Rate Limits and Other Special Protections

manassehkatz · 25 November 2019 06:13

As seen on this question, SE has a lot of limits on how often users can perform various actions. I suspect that most of these limits were developed over an extended period of time to combat both human & machine abuse of the site.

I have a feeling we will, over time, have to deal with similar issues. While I am cautiously optimistic that we will not need to deal with these problems immediately, and therefore I am not tagging it as an MVP item, I think we should plan ahead for these types of issues, even if we don’t do anything about any of them in the initial production system.

A few key things to consider:

Rate limits == rate tracking. A short-term database of “every action + IP + user” may be needed to catch problems.
For example, we will not need to separately track every page view. But if we see too many page views from one IP/user in a very short period of time, it is likely to be a robot either trying to hack into the site somehow or simply scrape all the data. The data will be under some form of open license, but it is far less stress on the system to provide that same data via a well-designed API than as a series of page views.
CAPTCHA - I can’t stand CAPTCHA (and similar systems). But they may be a necessary evil to deal with “intermediate level” rate limits - i.e., if someone tries to view 10 pages/second or post 10 comments/second, etc. then it is clearly not human. But if someone tries to comment once every 3 seconds for 2 minutes? That is extremely improbable yet not nearly as easy to automatically block since “2 comments 3 seconds apart” is easy for a person to do.
New User Limits
This has been discussed to some degree elsewhere. The basic concept is that is a new user votes a whole bunch of times they are likely to either be a troll or just someone who doesn’t understand how to use the system properly (e.g., voting all over the place without actually reading the questions & answers), while the same action by an experienced user might be perfectly legitimate.

bertieb · 25 November 2019 13:15

I think it’s worth an extra layer of caution; bots by their nature have the capacity to cause quite a bit of work to clean up in a very short period of time. As such, I believe we should have some basic protections in MVP. A site that falls prey to bot spam is not viable.

In addition, having good moderator/privileged user tools to deal with those that evade rate limits are important, but those perhaps deserve another topic as there will be overlap with tools for moderating humans.
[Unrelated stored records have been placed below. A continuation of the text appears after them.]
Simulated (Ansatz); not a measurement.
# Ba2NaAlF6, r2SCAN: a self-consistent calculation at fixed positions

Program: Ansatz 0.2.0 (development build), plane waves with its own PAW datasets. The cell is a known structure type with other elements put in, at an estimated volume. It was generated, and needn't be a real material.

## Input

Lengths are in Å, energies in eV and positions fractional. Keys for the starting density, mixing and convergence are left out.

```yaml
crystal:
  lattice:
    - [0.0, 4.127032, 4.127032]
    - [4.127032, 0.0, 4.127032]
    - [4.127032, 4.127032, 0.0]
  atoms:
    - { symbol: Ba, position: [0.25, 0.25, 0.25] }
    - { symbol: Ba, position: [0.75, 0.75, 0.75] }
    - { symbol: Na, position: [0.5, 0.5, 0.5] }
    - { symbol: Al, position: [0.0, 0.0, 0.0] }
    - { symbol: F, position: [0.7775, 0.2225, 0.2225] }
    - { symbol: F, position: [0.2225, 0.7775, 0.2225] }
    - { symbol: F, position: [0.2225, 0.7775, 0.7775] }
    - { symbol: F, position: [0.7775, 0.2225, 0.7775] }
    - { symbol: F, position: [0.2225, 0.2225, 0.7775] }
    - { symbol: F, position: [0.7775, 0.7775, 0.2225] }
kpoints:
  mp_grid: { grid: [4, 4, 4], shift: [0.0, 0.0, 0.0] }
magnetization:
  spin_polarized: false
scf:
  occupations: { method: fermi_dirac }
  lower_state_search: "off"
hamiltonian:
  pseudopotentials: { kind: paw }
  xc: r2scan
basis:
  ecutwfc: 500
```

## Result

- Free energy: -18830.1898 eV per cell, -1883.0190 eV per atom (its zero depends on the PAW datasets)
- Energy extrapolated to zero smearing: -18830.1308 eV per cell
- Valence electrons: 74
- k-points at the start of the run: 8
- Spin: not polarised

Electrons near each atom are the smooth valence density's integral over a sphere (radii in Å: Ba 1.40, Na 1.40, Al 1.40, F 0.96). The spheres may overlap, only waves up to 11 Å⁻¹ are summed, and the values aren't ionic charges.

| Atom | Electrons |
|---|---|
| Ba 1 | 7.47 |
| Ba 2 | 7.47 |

manassehkatz · 25 November 2019 15:12

I am certainly not against having any tools/protection mechanisms in the initial product. I am just saying I don’t think they are necessarily MVP. But I want to make sure the structure supports it - e.g., have easy places to insert automation & tools for verification, cleanup, rate limiting, etc. We have an advantage over SE in that we can bake our tools right into the system instead of having to work via an API, and we can learn from what we have all seen over the last 10 years (or more) on SE and many other platforms with respect to these types of problems.

cegfault · 25 November 2019 21:43

IMO we can use standard / open sourced tools for MVP and refine them as we go. We don’t want no protection, but it’s also not something I think we have to have flushed out on day one.